The arms scandal in India in which several officials were secretly filmed accepting bribe from journalists working for Tehleka.com, an internet mass medium, has given rise to wide-spread public disgust and has sent the BJP coalition reeling into an unprecedented turmoil. The extent of the tumult caused by the disclosures may be gauged from the fact that the UN Secretary-General, Kofi Anan, could not visit the Indian Parliament as scheduled, since it was going through a pandemonium triggered by the scandal and it had eventually to be recessed for a month.
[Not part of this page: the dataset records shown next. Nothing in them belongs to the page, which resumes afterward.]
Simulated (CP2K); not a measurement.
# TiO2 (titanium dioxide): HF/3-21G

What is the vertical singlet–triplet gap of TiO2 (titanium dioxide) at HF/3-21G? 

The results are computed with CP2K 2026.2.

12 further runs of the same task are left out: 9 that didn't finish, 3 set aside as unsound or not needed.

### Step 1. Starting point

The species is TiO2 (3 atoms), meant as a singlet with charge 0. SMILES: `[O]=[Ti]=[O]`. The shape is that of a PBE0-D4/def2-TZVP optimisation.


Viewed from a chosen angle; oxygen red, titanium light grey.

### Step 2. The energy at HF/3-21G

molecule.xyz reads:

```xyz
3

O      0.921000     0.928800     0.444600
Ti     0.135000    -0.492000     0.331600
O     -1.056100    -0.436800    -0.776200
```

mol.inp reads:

Within 24 hours of the disclosures, two Major-Generals and some other high ranking officers were suspended. Mr. Bangaru Laxman, head of the ruling Bharatya Janta Party (BJP) resigned from his office as one of the tapes showed him accepting a bribe of one lakh rupees. Ms Jaya Jaitley, leader of Samanta Party, an important component of the ruling coalition was caught by the hidden camera accepting a bribe of two lakh rupees. She too has resigned. So has Defense Minister, George Fernandes, who belongs to Samanta, and in whose house the transaction took place.. Trinamool Congress, another member of the coalition, has withdrawn its support to the government.
The tremor caused by this scandal has been referred to by almost all leading papers of India as unprecedented since the independence of the country, mainly because it exposes the dirty linen in the cupboards of the defense establishment treated till now as sacrosanct, and above suspicion.
India has otherwise contributed substantially to the world literature on political sleaze, scandals and scoundrels. The list of these includes some top political luminaries. Yet, the country has to its credit a continuous adherence to democracy -the biggest in the world.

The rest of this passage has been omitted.